Patrick Swayze’s brother, Don, has a nice role (which doesn’t end well for the poor guy who actually reformed and was on the rebound after a rough criminal life) as the second victim, Terrance Pruit. Pruit is shown at the beginning telling the group in a circle, as Dr. Lisa listens, his story of redemption after a failed life, with Ed mocking him. This is where Victor tells Lisa of his dreams of seeing a skinned alive figure. Pruit even sees Ed skinned alive while leaving the pig-skinning meat plant at end-shift.

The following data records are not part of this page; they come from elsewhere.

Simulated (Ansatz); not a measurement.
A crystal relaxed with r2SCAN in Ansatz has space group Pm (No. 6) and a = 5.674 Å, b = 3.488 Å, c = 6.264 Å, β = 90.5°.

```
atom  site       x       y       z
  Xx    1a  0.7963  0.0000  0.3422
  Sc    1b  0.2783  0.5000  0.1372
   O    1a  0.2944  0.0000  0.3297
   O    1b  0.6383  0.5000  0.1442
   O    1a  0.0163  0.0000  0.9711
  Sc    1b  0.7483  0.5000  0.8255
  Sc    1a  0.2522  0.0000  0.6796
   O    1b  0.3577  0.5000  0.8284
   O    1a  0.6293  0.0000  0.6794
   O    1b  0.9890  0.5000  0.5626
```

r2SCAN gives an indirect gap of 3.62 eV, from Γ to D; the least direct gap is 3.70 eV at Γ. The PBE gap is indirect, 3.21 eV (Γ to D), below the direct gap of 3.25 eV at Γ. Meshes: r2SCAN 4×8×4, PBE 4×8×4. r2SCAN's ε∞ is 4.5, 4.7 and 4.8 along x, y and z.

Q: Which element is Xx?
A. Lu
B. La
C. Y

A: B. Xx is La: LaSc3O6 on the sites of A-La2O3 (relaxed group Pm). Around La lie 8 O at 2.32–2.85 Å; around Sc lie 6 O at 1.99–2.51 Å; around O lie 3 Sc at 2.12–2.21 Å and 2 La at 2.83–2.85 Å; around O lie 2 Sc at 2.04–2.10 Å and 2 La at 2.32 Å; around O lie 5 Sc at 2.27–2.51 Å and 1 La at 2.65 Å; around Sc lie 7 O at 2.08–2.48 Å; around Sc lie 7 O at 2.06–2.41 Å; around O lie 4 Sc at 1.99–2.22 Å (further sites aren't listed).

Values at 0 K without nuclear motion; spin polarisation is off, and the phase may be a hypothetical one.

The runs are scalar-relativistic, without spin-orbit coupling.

This episode received critical acclaim even as viewership for the series continued to unimpress anymore. Fans like me, sad to say, no longer followed the show as we once did. And I followed the series religiously after the first season, often even catching reruns on late nights. But with no Mulder and Scully’s role scaled back in importance as opposed to Doggett and Reyes—although she would still get some time yearning for Mulder and trying to be a decent mother when the job wasn’t demanding her to be away—I admittedly fell away. Watching the ninth season this year, I sigh after each episode so far because I so badly want to like at least one of them. This one calls back to Hellraiser, reminding me of Frank Cotton, fed victims provided to him by his sister-in-law. The grisly story and far out there plot development, along with the gruesome results of being skinned alive (for extra yuck, as poor Don hangs there upside down, is still alive, his skin later found in the mine!), will appeal to gore fans. Reyes does indeed get central focus while Doggett, to his nature, remains grounded. As you might expect when Reyes tries to explain that the victims had premonitions and souls are transferred at the moment of their deaths to born babies to relive the same fates Doggett, on cue, is bewildered by her. It is a lot to swallow, to accept.

Reyes tormented by the detective that nearly killed her, his body possessed by the serial killer skinned at the mine, not eased by Scully’s talk of possibly stopping the cycle, is proven to have failed…as she “always does”.

*Hellbound is a tattoo on Swayze's arm and is often used by Ed as a mocking device towards his Pruit.